Skip to content

Synthesize tabular data

Outdated

Note that this example won't work with the latest version of ydata-synthetic.

Please check ydata-sdk to see how to generate synthetic data.

Using CTGAN to generate tabular synthetic data:

Real-world domains are often described by tabular data i.e., data that can be structured and organized in a table-like format, where features/variables are represented in columns, whereas observations correspond to the rows.

Additionally, real-world data usually comprises both numeric and categorical features. Numeric features are those that encode quantitative values, whereas categorical represent qualitative measurements.

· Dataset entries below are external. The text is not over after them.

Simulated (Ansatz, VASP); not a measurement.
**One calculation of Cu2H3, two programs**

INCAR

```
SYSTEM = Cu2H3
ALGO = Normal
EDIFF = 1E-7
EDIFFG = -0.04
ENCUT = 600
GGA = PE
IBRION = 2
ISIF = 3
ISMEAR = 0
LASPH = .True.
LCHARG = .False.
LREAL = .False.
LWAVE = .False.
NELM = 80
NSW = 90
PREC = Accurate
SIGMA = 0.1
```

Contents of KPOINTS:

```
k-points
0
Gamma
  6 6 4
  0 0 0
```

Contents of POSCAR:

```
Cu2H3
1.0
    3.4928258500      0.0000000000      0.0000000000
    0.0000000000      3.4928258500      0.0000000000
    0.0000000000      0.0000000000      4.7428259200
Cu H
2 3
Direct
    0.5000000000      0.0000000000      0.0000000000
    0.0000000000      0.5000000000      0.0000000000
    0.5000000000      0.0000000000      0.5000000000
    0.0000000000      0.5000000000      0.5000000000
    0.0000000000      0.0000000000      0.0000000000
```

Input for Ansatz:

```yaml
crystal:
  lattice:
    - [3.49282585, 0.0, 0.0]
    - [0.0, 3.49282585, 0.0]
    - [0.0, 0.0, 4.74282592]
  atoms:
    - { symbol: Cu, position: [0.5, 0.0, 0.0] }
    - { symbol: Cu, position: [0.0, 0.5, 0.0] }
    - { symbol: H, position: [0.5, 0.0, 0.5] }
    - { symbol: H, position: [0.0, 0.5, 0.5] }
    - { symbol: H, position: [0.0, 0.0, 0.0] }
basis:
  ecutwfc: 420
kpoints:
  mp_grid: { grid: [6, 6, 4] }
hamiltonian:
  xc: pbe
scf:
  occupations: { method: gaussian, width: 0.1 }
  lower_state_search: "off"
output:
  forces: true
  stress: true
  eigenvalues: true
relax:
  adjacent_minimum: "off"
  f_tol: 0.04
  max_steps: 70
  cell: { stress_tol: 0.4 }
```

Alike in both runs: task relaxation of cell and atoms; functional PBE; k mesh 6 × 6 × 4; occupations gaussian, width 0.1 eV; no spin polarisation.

CTGAN was specifically designed to deal with the challenges posed by tabular datasets, handling mixed (numeric and categorical) data:

Here’s an example of how to synthetize tabular data with CTGAN using the Adult Census Income dataset:

from pmlb import fetch_data

from ydata_synthetic.synthesizers.regular import RegularSynthesizer
from ydata_synthetic.synthesizers import ModelParameters, TrainParameters

# Load data and define the data processor parameters
data = fetch_data('adult')
num_cols = ['age', 'fnlwgt', 'capital-gain', 'capital-loss', 'hours-per-week']
cat_cols = ['workclass','education', 'education-num', 'marital-status', 'occupation', 'relationship', 'race', 'sex',
            'native-country', 'target']

# Defining the training parameters
batch_size = 500
epochs = 500+1
learning_rate = 2e-4
beta_1 = 0.5
beta_2 = 0.9

ctgan_args = ModelParameters(batch_size=batch_size,
                             lr=learning_rate,
                             betas=(beta_1, beta_2))

train_args = TrainParameters(epochs=epochs)
synth = RegularSynthesizer(modelname='ctgan', model_parameters=ctgan_args)
synth.fit(data=data, train_arguments=train_args, num_cols=num_cols, cat_cols=cat_cols)

synth.save('adult_ctgan_model.pkl')

#########################################################
#    Loading and sampling from a trained synthesizer    #
#########################################################
synth = RegularSynthesizer.load('adult_ctgan_model.pkl')
synth_data = synth.sample(1000)
print(synth_data)

Best practices & results optimization

Generate the best synthetic data quality

If you are having a hard time in ensuring that CTGAN returns the synthetic data quality that you need for your use-case give it a try to YData Fabric Synthetic Data. Fabric Synthetic Data generation is considered the best in terms of quality. Read more about it in this benchmark.

CTGAN, as any other Machine Learning model, requires optimization at the level of the data preparation as well as hyperparameter tuning. Here follows a list of best-practices and tips to improve your synthetic data quality:

  • Understand Your Data: Thoroughly understand the characteristics and distribution of your original dataset before using CTGAN. Identify important features, correlations, and patterns in the data. Leverage ydata-profiling feature to automate the process of understanding your data.

  • Data Preprocess: Clean and preprocess your data to handle missing values, outliers, and other anomalies before training CTGAN. Standardize or normalize numerical features to ensure consistent scales.

  • Feature Engineering: Create additional meaningful features that could improve the quality of the synthetic data.

  • Optimize Model Parameters: Experiment with CTGAN hyperparameters such as epochs, batch_size, and gen_dim to find the values that work best for your specific dataset. Fine-tune the learning rate for better convergence.

  • Conditional Generation: Leverage the conditional generation capabilities of CTGAN by specifying conditions for certain features if applicable. Adjust the conditioning mechanism to enhance the relevance of generated samples.

  • Handle Imbalanced Data: If your original dataset is imbalanced, ensure that CTGAN captures the distribution of minority classes effectively. Adjust sampling strategies if needed.

  • Use Larger Datasets: Train CTGAN on larger datasets when possible to capture a more comprehensive representation of the underlying data distribution.